Splus codes

S-plus codes for T₃-plots: write to rita.ghosh@wsl.ch

Based on the random sample X₁, X₂, ..., X_n (independently and identically distributed) from a probability distribution F, and a real number t, the empirical moment generating function or the emgf is defined as the sample mean m_n(t) = {e^tX₁+ e^tX₂ +...+ e^tX_n }/n. This quantity is an unbiased estimator of its population counterpart, namely the moment generating function m(t) = E[e^tX₁], provided that it exists in an open interval around zero. Due to their uniqueness properties, the mgf (emgf) can be used for goodness-of-fit tests.

The T₃-plots make use of the emgf and are graphical tools for testing univariate normality and for comparing two distributions of arbitrary shapes. T₃-plots can be used graphically as well as for formal hypothesis testing, i.e. given a level of significance. In the one sample case, the test statistic (the sample T₃-function) is the third derivative (with respect to the argument t) of the logarithm of the emgf. In the two sample case, the test statistic is the difference between the two T₃-functions. To fully understand the theoretical properties of these methods, background in asymptotic theory of mathematical statistics is required. However, implementation of these methods is not difficult and can easily be performed by practitioners even without prior experience in interpreting probability plots.

One-sample T₃ plot: Graphical test of univariate normality With this method one can test the null hypothesis that a set of univariate independent and identically distributed (iid) observations are normally distributed with an unknown mean and an unknown variance. While the approach is based on asymptotic arguments, the method incorporates finite sample corrections and it is location and scale invariant. Missing values are allowed and it is not necessary to standardize the data prior to analysis.
References:
Ghosh, S. (1996) Journal of the Royal Statistical Society, Series B.
Ghosh, S. (1999) Encyclopedia for Statistical Sciences, John Wiley.
Details: This procedure is used when the problem is to test the null hypothesis H_o: X~N(µ, σ²), i.e. the probability distribution of X is normal with unknown parameters µ and σ². The relevant S-plus command is, T3plot(X), where X is the vector of iid observations in S-Plus. This creates the T₃-function which is plotted against its argument. In addition to the T₃-function, the 99% and 95% rejection limits are also plotted. The null hypothesis of normality is rejected if the T₃-function of the given sample deviates significantly from the horizontal zero-line by crossing the rejection limits. 

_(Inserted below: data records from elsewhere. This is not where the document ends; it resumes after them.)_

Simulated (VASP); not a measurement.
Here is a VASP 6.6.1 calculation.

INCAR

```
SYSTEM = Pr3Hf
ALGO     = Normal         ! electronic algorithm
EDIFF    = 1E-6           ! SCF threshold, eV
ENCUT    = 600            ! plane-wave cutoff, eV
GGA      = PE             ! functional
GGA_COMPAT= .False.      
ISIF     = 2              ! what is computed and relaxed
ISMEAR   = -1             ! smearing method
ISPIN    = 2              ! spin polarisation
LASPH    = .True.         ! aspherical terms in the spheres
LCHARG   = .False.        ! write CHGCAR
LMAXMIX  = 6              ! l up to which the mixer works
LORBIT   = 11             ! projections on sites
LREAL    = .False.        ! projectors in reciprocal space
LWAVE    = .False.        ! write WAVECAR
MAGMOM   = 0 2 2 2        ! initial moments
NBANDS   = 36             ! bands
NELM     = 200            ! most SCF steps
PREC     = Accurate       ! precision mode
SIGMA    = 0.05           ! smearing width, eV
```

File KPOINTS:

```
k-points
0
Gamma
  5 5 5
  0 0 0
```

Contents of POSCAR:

Two-sample T₃ plot: Graphical comparison of two distributions Based on two independent random samples, this method tests the null hypothesis that the shapes of the two underlying distributions are the same. Missing values are allowed and it is not necessary to standardize the data prior to analysis. The method is location and scale invariant. Small sample corrections are incorporated.
Reference:
Ghosh, S. & Beran, J. (2000) Journal of Computational and Graphical Statistics. 
Details: This procedure is used when the problem is to test the null hypothesis H_o: F₁ = F₂, i.e. the probability distributions of the univariate and independent random variables X₁ and X₂ are the same. The Two-sample T₃ plot works quite like the one sample method, except that in the two sample case, the twot3 function is used which creates a plot of the difference between the two one-sample T₃-functions and the corresponding 99% and 95% rejection limits. The null hypothesis is rejected if the two sample T₃ function crosses the rejection limits. In the two sample case, bootstrap is used to construct the rejection bands.